I don’t like Green Lantern.
There, now you’re really going to trust my review!
One Earth man specially selected by alien to wield the power of green light to defend the universe I can take. Hell, I even dig that multiple men have borne the ring over the years.
It’s when you add to that all the various other Green Lanterns, and the home world, and the power battery, and the other colored Lanterns – and then make that one of the central mythologies of the DC Universe – that my interest wanes.
All of those credulity-stretching elements make Green Lantern just another employee – a foot solider in a galactic brigade with the same standard issue weapon as all his comrades. Heck, sometimes other Green Lanterns can even operate in the same sector! Even when Marvel has expanded their most popular lines of comics, they’ve never trivialized an original hero concept quite as much as that.
DC went all-in on Lanterns in their reboot, not knowing at the time they set the slate that the Ryan Reynolds summer blockbuster would tank. But, flop or not, this is the obvious title that new fans would be flocking to. Is it up to the task?
Green Lantern #1
Written by Geoff Johns, art by Doug Mahnke & Christian Alamy w/Tom Nguyen
Rating: 1.5 of 5 – Weak
In a Line: “You’ve been off-planet too long, you’re beyond out-of-touch with everyday life – and people!”
#140char Review: Green Lantern #1 aimed at anyone BUT a new reader. It’s confusing. No denying Hal Jordon is magnetic to read; pity it’s >half about Sinestro
CK Says: Skip it.
This debut issue could not be any more unfriendly to a new reader or non-DC collector reading all 52 books. And, friendliness aside, it’s not very good.
I’m not entirely sure what to say about it, because it was clearly not aimed at me. The plot feels like it picks up from some prior action that remains unnamed. We follow a seemingly destitute and clueless Hal Jordan (even though I don’t think he’s the latter) as he gets evicted and botches a date, and a seemingly newly-introduced and highly moral Sinestro (even though I’m pretty sure he’s neither) as he zips around in space, seemingly planning something awesome and not at all sinister.
That’s it. You have now read Green Lantern #1.
This book lacks just about all there is to lack in the plot and script department. Some caption boxes or thought bubbles would have been kind to orient the reader, or even to add a little texture to an absurdly fast read. There is no explanation of how the ring works, anywhere. There is no mention of the fact that last week we saw Guy Gardner as Earth’s GL in the present and Hal as a member of the Justice League five years in the past. We meet a council of blue-headed dwarves who apparently act as the DMV for the apparently noble green power rings, but they are asses and kill one of their own for disagreeing with them. And what is a Star Sapphire ring?

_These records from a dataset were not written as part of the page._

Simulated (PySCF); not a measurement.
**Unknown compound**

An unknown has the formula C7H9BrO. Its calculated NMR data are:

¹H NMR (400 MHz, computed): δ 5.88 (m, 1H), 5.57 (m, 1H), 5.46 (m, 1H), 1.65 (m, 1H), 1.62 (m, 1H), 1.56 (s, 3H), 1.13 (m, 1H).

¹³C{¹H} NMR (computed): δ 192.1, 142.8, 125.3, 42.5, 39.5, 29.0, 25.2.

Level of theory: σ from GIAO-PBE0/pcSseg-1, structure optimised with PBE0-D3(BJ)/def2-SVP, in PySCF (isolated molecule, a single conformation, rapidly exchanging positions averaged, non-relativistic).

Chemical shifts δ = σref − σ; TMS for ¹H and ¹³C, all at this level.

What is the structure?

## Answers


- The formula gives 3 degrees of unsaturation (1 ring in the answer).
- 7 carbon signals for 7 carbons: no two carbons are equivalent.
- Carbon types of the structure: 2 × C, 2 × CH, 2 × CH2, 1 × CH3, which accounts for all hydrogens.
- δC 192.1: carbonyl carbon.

Uneven art does the issue no favors. Sinestro is both red and pink throughout. Backgrounds of tight shots are vague and empty, as in one shot of Hal and Carol at dinner with a blank wall behind them when it’s been established that one doesn’t exist in any direction. One non-red-robed blue-headed dwarf guy appears out of nowhere (why is his robe different?) only to be zapped a panel later? We see the detailed emptiness of the apartment Hal leaps into (pictured higher than his own window) only to be confronted by a half dozen people in it a page later (when it is clearly below his window).
We get zero context of why Sinestro was imprisoned, except that he turned dictator on his own planet (which was maybe a good thing?), only to then visit his planet and see a Sinestro Corps (?) of Yellow Lanterns (?) enslaving other pink/red people (?). Sinestro easily dispatches a yellow-ringed scout, even though I’m pretty sure yellow is what the green ring is weak to.
The one thing the issue did bother to establish is that the ring chooses the wearer, and it implies that there is one ring bearer per sector. The final page cliffhanger neatly refutes both points.
While this intercutting issue may have been a thrill for fans who know the Green Lantern mythology, it’s a toss-away for new adult readers and those with a vague understanding of GL’s background. It barely makes a lick of sense, and though Hal is sympathetic the only likeable character is Carol Fenris. It is a decent issue for younger readers, with its simplistic “plot,” no bad language, and limited violence.